What is cantilever bend testing?
Definition and purpose
Cantilever bend testing assesses a component’s flexural response by applying a controlled force at a set distance from a fixed end. The test measures bend force, stiffness, deflection angle, and, where relevant, the break point.
This method is commonly used for small, delicate components where flexibility and resistance to deformation are critical. Examples include:
- Electrical terminals that must flex without breaking
- Toothbrush bristles that require consistent deflection resistance
- Syringe needle shafts where controlled flexibility ensures safety and performance
- Aluminium screw caps that must retain shape during application
How it is performed
The test typically involves:
- Securing one end of the sample in a fixed clamp or fixture.
- Applying force at a defined point along the free end, perpendicular to its length.
- Measuring the applied force and resulting deflection to calculate stiffness or detect failure.
Fixtures are selected or designed for the component’s shape and material properties. For example, toothbrush bristles may require a multi-position head clamp, while an aluminium cap may need a contoured holder to prevent slippage.
Anchorage strength testing
Definition and purpose
Anchorage strength testing evaluates how securely a component is fixed into place, whether crimped, inserted, bonded, or moulded into a base. The aim is to determine the pull-out, push-out, or shear force needed to cause separation.
This is critical in applications where product safety depends on retention strength, such as:
- Toothbrush tuft pull-out resistance
- Electrical pin or terminal retention in connectors
- Embedded roots in composite materials
How it is performed
Typical steps include:
- Clamping the base or housing of the component in a fixed grip.
- Applying force directly to the inserted or embedded part via a pull, push, or rotational load.
- Recording the maximum force before detachment or failure.
Specialised fixtures, such as vice-style grips or spring-loaded clamps, are often used to maintain alignment and avoid damage before testing begins.
Industry standards for material testing
Relevant standards
- MIL-STD-202 - Covers mechanical and environmental tests for electronic components, including terminal bending and pull tests.
- ISO 20126 - Specifies methods for measuring toothbrush tuft retention force, with defined minimum pull-out values.
- BS EN ISO 9626 - Defines requirements for stainless steel needle tubing, including stiffness and strength parameters.
- ASTM D2281 - Specifies methods for determining bending strength of needles.
Why standards matter
Following recognised standards ensures results are:
- Repeatable and reproducible across laboratories
- Accepted by regulators and customers
- Useful for benchmarking supplier performance
Compliance also guides fixture design and test parameters, as both must meet the dimensional and procedural requirements specified.

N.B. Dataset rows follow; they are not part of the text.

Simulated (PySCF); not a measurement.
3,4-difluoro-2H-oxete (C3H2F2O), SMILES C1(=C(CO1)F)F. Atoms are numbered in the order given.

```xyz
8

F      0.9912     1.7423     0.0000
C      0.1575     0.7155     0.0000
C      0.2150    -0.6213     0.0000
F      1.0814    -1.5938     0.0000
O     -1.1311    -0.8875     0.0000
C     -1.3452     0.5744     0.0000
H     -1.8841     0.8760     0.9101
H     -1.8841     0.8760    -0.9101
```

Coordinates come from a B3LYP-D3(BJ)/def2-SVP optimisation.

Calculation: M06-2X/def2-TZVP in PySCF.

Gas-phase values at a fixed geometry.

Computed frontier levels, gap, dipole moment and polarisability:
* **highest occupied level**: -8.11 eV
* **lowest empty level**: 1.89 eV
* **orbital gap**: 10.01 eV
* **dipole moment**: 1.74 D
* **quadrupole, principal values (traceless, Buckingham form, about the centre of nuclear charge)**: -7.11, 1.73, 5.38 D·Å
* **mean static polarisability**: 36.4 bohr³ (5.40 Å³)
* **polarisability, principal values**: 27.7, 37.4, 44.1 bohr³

Specialised testing techniques
Application areas
Cantilever bend and anchorage strength tests can be adapted for niche applications, including:
- Lipstick bullet break testing to ensure cosmetic products maintain structural integrity during use
- Needle flexure testing to measure syringe needle bend resistance without permanent deformation
- Diamond tool edge break strength testing to verify durability of precision cutting instruments
- Crease line strength testing in packaging to ensure folding cartons hold shape under load
Why they matter
Many products have unique performance requirements that cannot be addressed with generic fixtures. Niche tests often require:
- Modified protocols
- Custom holding jigs
- Fine-resolution sensors to detect small forces or subtle deflections
This adaptability allows manufacturers to test precisely for their market needs and reduce in-service failures.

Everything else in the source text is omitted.